Representation according to the Bulgarian law of obligations

The Representation is a legal institution referring to legal actions of one person (agent) on behalf of another (principal) whereby the principal has to bear the consequences resulting from the agent’s legal actions.

There are two forms of representation to be distinguished: voluntary representation – here, the representation is wanted and organized by the principal; and the second form is obligatory representation imposed by the law – in this case the law itself requires representation by certain persons. The general rules regarding the representation in Bulgaria can be found in the Bulgarian Obligations and Contracts Act.

Necessity and purpose of the representation

The necessity of performing legal actions in the name of another person may arise from different contexts. It may be caused by the inability to act, lack of time, physical impossibility, lack of competence and so on. The conclusion of a contract between an agent and a third party is recommended if the principal cannot or does not want to be on site or if the transaction is legally complicated and the principal prefers therefore an experienced reliable person to act instead of him. The representation is also necessary in cases where for specific reasons a person is not able to act or not (fully) legally competent. Excluding natural persons unable to act, the representation institute applies to legal entities as well – the persons that are appointed to represent the legal entity (company) act as agents of the legal entity. The obligatory representation regulates that minors have representatives appointed by the law – their parents.

Effect of the representation

The representation is a well-known legal institute with wide practical application. It has legal effect only if the following preconditions are satisfied:

1) declaration of intent to be represented

2) coming from the principal

3) within the power of his own representation power and

4) in cases where representation is permitted.

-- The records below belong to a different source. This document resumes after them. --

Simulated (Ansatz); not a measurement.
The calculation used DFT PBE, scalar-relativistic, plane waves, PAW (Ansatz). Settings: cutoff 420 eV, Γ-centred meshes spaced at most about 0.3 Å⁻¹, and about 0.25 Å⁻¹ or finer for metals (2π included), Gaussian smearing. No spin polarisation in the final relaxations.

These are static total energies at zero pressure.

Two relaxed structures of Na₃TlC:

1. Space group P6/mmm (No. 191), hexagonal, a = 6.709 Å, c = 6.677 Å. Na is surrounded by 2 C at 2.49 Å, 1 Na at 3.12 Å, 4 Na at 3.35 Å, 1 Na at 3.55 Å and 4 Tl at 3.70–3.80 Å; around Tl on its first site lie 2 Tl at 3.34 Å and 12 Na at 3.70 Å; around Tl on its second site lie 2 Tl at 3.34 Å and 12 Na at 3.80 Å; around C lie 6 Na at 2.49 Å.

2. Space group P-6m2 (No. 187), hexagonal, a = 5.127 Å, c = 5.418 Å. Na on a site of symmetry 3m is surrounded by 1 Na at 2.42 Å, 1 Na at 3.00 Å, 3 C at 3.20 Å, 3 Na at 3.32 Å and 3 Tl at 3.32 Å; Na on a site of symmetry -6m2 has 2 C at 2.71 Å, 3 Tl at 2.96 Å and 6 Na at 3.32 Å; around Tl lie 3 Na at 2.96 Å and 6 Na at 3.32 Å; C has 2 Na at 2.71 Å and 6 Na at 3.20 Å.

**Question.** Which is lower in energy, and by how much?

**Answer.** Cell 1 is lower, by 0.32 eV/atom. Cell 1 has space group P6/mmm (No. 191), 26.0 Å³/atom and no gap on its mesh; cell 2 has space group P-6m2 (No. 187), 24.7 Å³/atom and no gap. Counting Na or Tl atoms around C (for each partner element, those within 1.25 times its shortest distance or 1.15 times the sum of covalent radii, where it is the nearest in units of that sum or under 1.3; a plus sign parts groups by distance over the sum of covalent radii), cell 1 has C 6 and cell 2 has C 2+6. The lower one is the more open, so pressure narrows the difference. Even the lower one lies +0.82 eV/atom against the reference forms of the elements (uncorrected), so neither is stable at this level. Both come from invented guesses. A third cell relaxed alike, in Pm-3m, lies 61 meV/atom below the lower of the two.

1) The agent must deliver an own declaration of intent. If instead of an own declaration of will someone else’s is delivered, the acting person is not an agent but an errand boy. To guarantee the declaration of intent delivered by the agent, he must be capable of acting.

2) The agent must deliver the declaration of intent in the name of the principal. He must make obvious that he is acting in someone else’s name. If the agent does not mention the name of the principal when he delivers the declaration of will or if the third party does not realize that the agent is acting in someone else’s name, the agent is treated as if he acted in his own name. The declaration of intent takes effect for and against the agent.

3) The agent must have powers of representation and act within these powers. If the principal authorizes the agent to act in his name, he determines the extent of the power of representation. For example, it may be determined by the character of legal actions that the agent may perform. If several persons have been authorised to exercise the same right to act, each of them may perform the act by himself unless something else is provided by the authorisation (Article 39 (2) law of obligations and contracts). The actual authority based on a legal transaction is called power of attorney. Regarding legal agency, the extent of the actual authority is provided by the law.

According to Article 42 of the law, a person that acts as an agent in absence of a granted actual authority has to pay damages to the other party that acted in good faith. The person under whose name the contract in absence of a granted actual representation powers has been concluded may also accept this contract.

4) In several cases, where strictly personal legal actions are required (marriages, wills etc.) agency is inadmissible as in these cases the legal actions are decided by the personal estimation of the person.

If the agent and the negotiating person make an agreement that derogates the principal, the contract will not be effective for the principal (Article 40 of the law of obligations and contracts).

In absence of the principal’s explicit consent, the agent may not conclude legal transactions with himself or third parties represented by the same agent in the principal’s name. The principal may revoke the power of attorney and the agent may reject it at any time. Neither principal nor agent may waive these rights (Article 38 of the law).

The agent is entitled to transfer rights to another person if it is within his authorisation or if the substitute power of attorney was required to safeguard the principal’s interest.

Formation of representation powers

The representation power is always formed as a consequence of a legally relevant fact. Mostly, it arises as a consequence of the following legally relevant facts:

1) declaration of intent made by a private person:

- from the principal’s unilateral declaration of intent (authorisation), e.g. his last will

- a contract.

2) Formation of representation power by an enactment:

- If the representation power arises from an administrative act, e.g. if the administrative act is appointed by a guardian that hereby obtains actual authority

- from a court decision

- from a child’s birth (parents obtain the actual authority for their child).

Termination

The represetntation is cancelled in the following cases:

- with the death of the agent or principal;

- with the dissolution of the legal entity;

- with the incapacitation of the agent or principal;

- with the withdrawal of the representation powers;

- with the adoption;

- regarding the guardianship over persons placed under disability: with the cancellation of the guardianship etc.

According to Article 41 of the law of obligations and contracts, the annulment of the power of attorney may not be hold out to third parties that negotiated in good faith, if the annulment requires a registration and if the registration has been made.